TTAB Test: Is WORLDBROWSER Merely Descriptive of an Online Travel Website?
Douglas A. Shachnow applied to register the mark WORLDBROWSER for an online travel information website for travel agents, but the USPTO refused registration, finding the mark merely descriptive of the services under Section 2(e)(1). Mr. Shachnow argued that the mark is a double entendre, one meaning being "an individual who browses the world." How do you think he fared on his trip to the TTAB? In re Douglas A. Shachnow, Serial No. 85717182 (February 2, 2015) [not precedential].
Examining Attorney Karen K. Bush asserted that WORLD "refers to the earth, which merely denotes the scope of the travel information." She also relied on several registrations in which the word "world" is disclaimed for travel-related services. Applicant Shachnow pointed to six registrations in which "world" was not disclaimed, but the Board distinguished those registrations because the marks involved were unitary marks in the form of slogans (e.g., TRAVEL THE WORLD ONE HOP AT A TIME), as to which individual words are not disclaimed.
The Board concluded that WORLD immediately describes a feature of applicant's services, namely that the information relates to world-wide travel.
As for the word BROWSER, both the examining attorney and the applicant provided these definitions: (1) one that browses; (2) a computer program for accessing sites or information on a network (as the World Wide Web). The Board found that, since a "browser program" is the generic name of software that allows one to scroll through documents or databases, and since applicant's services provide a database of world travel information and links to websites, the term "browser" is descriptive of the services.

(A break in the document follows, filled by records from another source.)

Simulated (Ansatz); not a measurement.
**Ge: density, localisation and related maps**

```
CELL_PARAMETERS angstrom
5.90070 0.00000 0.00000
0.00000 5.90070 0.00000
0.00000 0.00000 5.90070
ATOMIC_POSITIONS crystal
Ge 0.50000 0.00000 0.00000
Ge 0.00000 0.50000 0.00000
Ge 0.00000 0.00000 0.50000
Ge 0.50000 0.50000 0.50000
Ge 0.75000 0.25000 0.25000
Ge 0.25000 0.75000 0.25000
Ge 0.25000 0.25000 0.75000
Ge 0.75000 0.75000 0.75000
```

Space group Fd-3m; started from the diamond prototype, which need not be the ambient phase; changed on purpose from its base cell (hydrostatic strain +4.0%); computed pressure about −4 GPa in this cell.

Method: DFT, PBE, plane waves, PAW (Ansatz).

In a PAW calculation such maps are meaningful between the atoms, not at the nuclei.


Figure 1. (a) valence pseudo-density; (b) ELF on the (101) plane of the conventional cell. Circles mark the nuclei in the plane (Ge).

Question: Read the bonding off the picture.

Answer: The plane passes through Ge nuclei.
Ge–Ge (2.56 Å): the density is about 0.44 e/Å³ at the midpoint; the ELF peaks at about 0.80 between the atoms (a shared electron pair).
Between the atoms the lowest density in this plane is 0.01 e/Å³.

When combined, the terms WORLD and BROWSER retain their descriptive connotations, and the combination is itself descriptive.
Applicant Shachnow contended that the mark is a double entendre: "on the one hand, an individual who browses the world through traveling and, on the other, goods that allow one to access a website containing information about the world." The Board, however, found, that both meanings are merely descriptive of applicant's services, and so the double entendre argument went nowhere.
[T]he mark WORLDBROWSER immediately conveys a use of Applicant's services, which is to scan through Applicant's website and collection of data thereon to obtain travel information regarding many countries. The other connotation of the mark is that Applicant's services consist of the provision of access to a database relating to world travel information.
And so the Board affirmed the refusal.